“The Future of Successs” now an age-old classic, is one of the plethora of books written by Robert Reich, a reputed labor economist known for his analysis of the “New Economy” and its ramifications.
Never suffering from a dearth of observations, Reich proclaims in “The Future of Success” that the “New Economy” is fundamentally different from the “Old Economy.” While the latter focused on the mass-production of labor-intensive goods, the more contemporary former term conveys an economy more focused with knowledge-intensive goods.
The shift from labor-intensive to knowledge-intensive goods may not seem at all too radical. But labor economist Robert Reich will be quick to tell you that it has grave consequences for the labor market.
Under the “Old Economy,” many a skilled hand could be put to use in manufacturing goods. The secondary sector (economic jargon for the industrial sector) was able to handle the swelling of its ranks because an increase in consumption was linked to an increase in the number of employees.
Unfortunately for job-seekers, the rules of the game have fundamentally changed under the “New Economy.” Knowledge-intensive goods do not require a large number of workers; in fact, a small number of innovative thinkers can propel a company towards success. What does this mean for companies’ employment strategies?
Shed. Shed. Shed.
Reich lists the changing rules of employment in his taxonomy as follows:
“Old Economy (mid-twentieth century)
-Steady work with predictably rising pay
-Wage compression, and the expansion of the middle class
-The end of steady work
-The necessity of continuous effort
Reich also notes that the New Economy has lasting implications for how we perceive education:
“The real value of a college education to one’s job prospects has less to do with what is learned than with who is met. The parents of one’s classmates, and the friends of their parents, provide connections to summer jobs and first jobs, then later to clients and business customers. Loyal alumni offer further deals. The more prestigious the university, the more valuable such connections are likely to be. To the extent that an Ivy League education has superior value, that value has less to do with the grandeur of its libraries or the cleverness of its professoriat than with the superiority of its connections.” (p.134)

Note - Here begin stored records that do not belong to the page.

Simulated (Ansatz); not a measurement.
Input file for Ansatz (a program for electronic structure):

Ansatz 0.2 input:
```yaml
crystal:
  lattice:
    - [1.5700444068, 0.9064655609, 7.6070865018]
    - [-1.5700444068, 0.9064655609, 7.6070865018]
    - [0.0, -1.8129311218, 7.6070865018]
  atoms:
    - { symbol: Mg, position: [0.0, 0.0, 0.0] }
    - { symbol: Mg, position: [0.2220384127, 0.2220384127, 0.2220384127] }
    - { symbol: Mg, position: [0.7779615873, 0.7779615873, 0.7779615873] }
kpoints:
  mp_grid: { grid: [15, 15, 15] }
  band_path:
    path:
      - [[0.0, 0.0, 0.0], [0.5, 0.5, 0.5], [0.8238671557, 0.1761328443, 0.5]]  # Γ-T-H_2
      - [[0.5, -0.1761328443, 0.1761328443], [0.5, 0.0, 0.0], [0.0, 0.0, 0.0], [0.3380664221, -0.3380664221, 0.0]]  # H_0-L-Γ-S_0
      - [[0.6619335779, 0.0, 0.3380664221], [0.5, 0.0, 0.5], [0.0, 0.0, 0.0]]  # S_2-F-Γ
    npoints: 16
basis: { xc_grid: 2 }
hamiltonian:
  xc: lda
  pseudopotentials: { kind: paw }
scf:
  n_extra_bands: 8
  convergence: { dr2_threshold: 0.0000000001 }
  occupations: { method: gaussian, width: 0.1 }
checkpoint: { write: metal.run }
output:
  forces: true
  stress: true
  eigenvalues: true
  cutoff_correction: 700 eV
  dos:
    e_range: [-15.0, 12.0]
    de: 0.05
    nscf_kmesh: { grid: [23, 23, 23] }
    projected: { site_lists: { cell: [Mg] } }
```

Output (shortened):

His observations go beyond the scope of the merits of university education at a prestigious university:
“[P]eople at or near the top are doing remarkably well, to be sure. They possess just the right combination of talents and connections, and have sol themselves adeptly. But they are not winning it all; they are sharing some of their winnings with talented people arrayed around them on whom they depend, and those people in turn are sharing some of their winnings with others on whom they depend, and so on, extending outward and downward in a vast network of interconnections. As talented people make names in their fields, they’re worth more.”
To top it all off, Reich draws upon a quote from Tom Peters, who provides readers with a maxim telling of just how commoditized our world has become in his article “The Brand Called You”:
“starting today you are a brand. You’re every bit as much a brand as Nike, Coke, Pepsi, or the Body Shop […] the most important job is to be head marketer for the brand called you.”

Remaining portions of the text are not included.